"Alaska waters are ice free," Rick Thoman, a climate specialist at the Alaska Center for Climate Assessment and Policy, told multiple media sources.
"This is definitely an extreme year — even by more recent standards in a changed arctic," added Walt Meier, a senior research scientist at the National Snow and Ice Data Center (NSIDC).
According to reports, the closest ice to Alaska is currently about 150 miles northeast of Kaktovik, a city in the North Slope Borough of Alaska.
Although sea ice typically melts along the Alaskan coast during the summer months, sea surface temperatures in July were 5 degrees Celsius higher than the 1981-2010 average. While the sea ice melted completely two years ago, it never melted as early as this.

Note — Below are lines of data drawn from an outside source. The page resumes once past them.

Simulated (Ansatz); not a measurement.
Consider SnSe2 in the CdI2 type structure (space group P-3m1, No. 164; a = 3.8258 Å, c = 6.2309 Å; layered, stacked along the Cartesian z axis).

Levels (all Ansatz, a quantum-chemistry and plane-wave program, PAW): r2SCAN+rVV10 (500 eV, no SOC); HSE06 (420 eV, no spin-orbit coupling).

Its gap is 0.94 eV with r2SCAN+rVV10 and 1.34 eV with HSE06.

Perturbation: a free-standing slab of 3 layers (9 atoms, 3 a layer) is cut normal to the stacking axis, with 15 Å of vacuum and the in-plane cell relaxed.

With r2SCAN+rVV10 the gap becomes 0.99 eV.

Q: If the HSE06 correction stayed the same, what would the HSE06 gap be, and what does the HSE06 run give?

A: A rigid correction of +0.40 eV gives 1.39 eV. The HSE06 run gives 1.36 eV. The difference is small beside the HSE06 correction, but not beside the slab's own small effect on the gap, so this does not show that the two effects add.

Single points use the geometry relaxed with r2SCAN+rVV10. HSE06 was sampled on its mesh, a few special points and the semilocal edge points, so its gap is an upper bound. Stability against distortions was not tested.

"It's cleared earlier than it has in any other year," Thoman told Mashable.
According to Zack Labe, a climate scientist at the University of California, Irvine, the expedited melting of sea ice in Alaskan waters is due to the long-term warming of the Arctic.
"Air temperatures are now rising at more than twice the rate of the global mean temperature — a phenomenon known as 'Arctic Amplification,’” Labe told Mashable in June.
Polar or Arctic amplification is a phenomenon that produces a larger change in temperature near the poles compared to the rest of the globe.
According to the NSIDC, atmospheric data reveals that Arctic warming and declining ice could spur further climate change across the planet.
“Wind patterns are expected to spread the warming over high-latitude land areas, warming the tundra and its underlying permafrost. There is growing recognition that this could thaw permafrost and release the carbon stored in these soils back to the atmosphere, further accelerating climate warming. Some numerical simulations indicate that loss of the sea ice cover may lead to changes in storm tracks and rainfall patterns over Europe or the American West,” the NSIDC explains.